Either way, it’ll be very difficult to see this shake out – I suppose there aren’t too many levers to pull on the media side. You just have a couple options:

  • First, you can focus on the revenue side. I doubt that you can find more money by promoting the "hits" so I assume it’ll come from Long Tail media within established channels. This would mean you expose people to more of the niche stuff, and maybe people will start buying that.
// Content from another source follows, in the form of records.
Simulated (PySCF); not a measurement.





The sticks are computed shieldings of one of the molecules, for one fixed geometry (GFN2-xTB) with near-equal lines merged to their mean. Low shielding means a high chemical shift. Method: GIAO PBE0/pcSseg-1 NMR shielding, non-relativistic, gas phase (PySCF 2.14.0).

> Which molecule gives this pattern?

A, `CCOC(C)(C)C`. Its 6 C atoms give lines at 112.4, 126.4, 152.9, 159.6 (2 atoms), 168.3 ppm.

  • Related to that idea, perhaps you can carve new media genres out and find some hits in
    there. Many folks have observed that there’s a huge trend towards "media fragmentation" out there – whereas 50 years ago we had 4 channels, now we have hundreds or thousands, plus Internet, plus XM radio, plus all that stuff. So maybe within a big industry like gaming, certain sub-genres form, then grow bigger, until they create mainstream categories themselves
  • Another option is obviously to focus on cost. So if you can help carve down the pipeline that it takes to create this content, that might be useful. It’s funny that user-generated content, for example, has emerged as a worthy way to create destination sites rather than paying a bunch of writes, photographers, and designers to create the site for you. Perhaps other methods will emerge to make generating content easier/faster

I think ultimately, all of these approaches will work, and you’ll see focus on each method. That said, I’ll be keeping my eye most closely on the fragmentation of media and how these fragments grow and take on lives of their own.